Date: June 15, 2023
Place: New Delhi
SBI Mutual Fund, the most prominent asset manager in India, projects a bullish performance for the Indian rupee throughout the remaining half of 2023, thanks to the subsiding oil prices and reduced intervention from the central bank. Namrata Mittal, chief economist at SBI Mutual Fund, suggests the rupee could potentially surge to 80 per dollar by the year-end, marking its first yearly appreciation since 2017.
A significant drop in crude oil prices is enhancing India’s current account status. The country, which usually depends on inflows into its equity market to mitigate perennial deficits, has seen an improvement in its balance of payments. Furthermore, the surge in services exports, which has become an increasingly important factor in recent months, contributes to this improved economic outlook.
“The balance of payments, which was in a sharp deficit a few quarters ago, could be neutral thanks to a fall in commodity prices and services exports holding up well,” stated Mittal. In the past, the Reserve Bank of India (RBI) has often intervened to amass dollars to prevent a rapid appreciation in the rupee. However, according to Mittal, the central bank may find a gradual strengthening of the rupee more palatable.

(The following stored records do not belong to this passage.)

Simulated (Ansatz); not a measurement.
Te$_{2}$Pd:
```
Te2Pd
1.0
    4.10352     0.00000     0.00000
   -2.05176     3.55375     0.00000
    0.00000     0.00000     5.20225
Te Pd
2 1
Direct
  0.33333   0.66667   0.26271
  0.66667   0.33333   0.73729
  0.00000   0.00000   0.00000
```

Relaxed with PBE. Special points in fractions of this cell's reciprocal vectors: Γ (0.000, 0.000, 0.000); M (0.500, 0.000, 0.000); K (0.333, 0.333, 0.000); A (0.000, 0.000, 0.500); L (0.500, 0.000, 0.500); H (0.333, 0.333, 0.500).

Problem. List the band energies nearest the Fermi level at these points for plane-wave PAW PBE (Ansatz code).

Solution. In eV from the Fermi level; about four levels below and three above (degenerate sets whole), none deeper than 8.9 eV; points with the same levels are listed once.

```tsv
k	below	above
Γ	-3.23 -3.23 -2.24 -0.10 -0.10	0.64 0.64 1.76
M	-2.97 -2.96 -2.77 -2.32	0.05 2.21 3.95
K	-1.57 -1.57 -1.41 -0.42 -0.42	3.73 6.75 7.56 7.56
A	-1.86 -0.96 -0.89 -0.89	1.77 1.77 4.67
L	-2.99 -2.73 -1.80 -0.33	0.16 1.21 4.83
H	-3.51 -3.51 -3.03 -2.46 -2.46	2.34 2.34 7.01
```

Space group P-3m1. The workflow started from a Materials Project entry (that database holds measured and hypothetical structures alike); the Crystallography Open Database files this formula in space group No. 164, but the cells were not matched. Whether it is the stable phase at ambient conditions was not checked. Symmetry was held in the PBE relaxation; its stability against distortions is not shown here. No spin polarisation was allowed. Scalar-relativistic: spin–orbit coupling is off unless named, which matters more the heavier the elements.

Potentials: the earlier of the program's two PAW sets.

Mittal explained that the RBI generally opposes drastic currency fluctuations. “RBI is not in favor of sharp movements,” she commented. “If there is sharp appreciation pressure, they will intervene.”
Her outlook aligns with predictions from other market analysts. For instance, Citigroup expects the rupee to recover from its historical lows as the RBI reduces its dollar acquisitions. Meanwhile, Bloomberg Intelligence forecasts the rupee to strengthen to slightly below 80 per dollar by March 2024.
The rupee has already shown signs of this predicted strengthening, with a 0.8% gain this year, making it one of the two Asian currencies that have appreciated against the US dollar. On Wednesday, the currency closed 0.3% stronger at 82.1062.
This trend bodes well for India’s economic recovery, but experts also highlight the importance of maintaining stability in these improvements to ensure sustainable growth in the longer term.”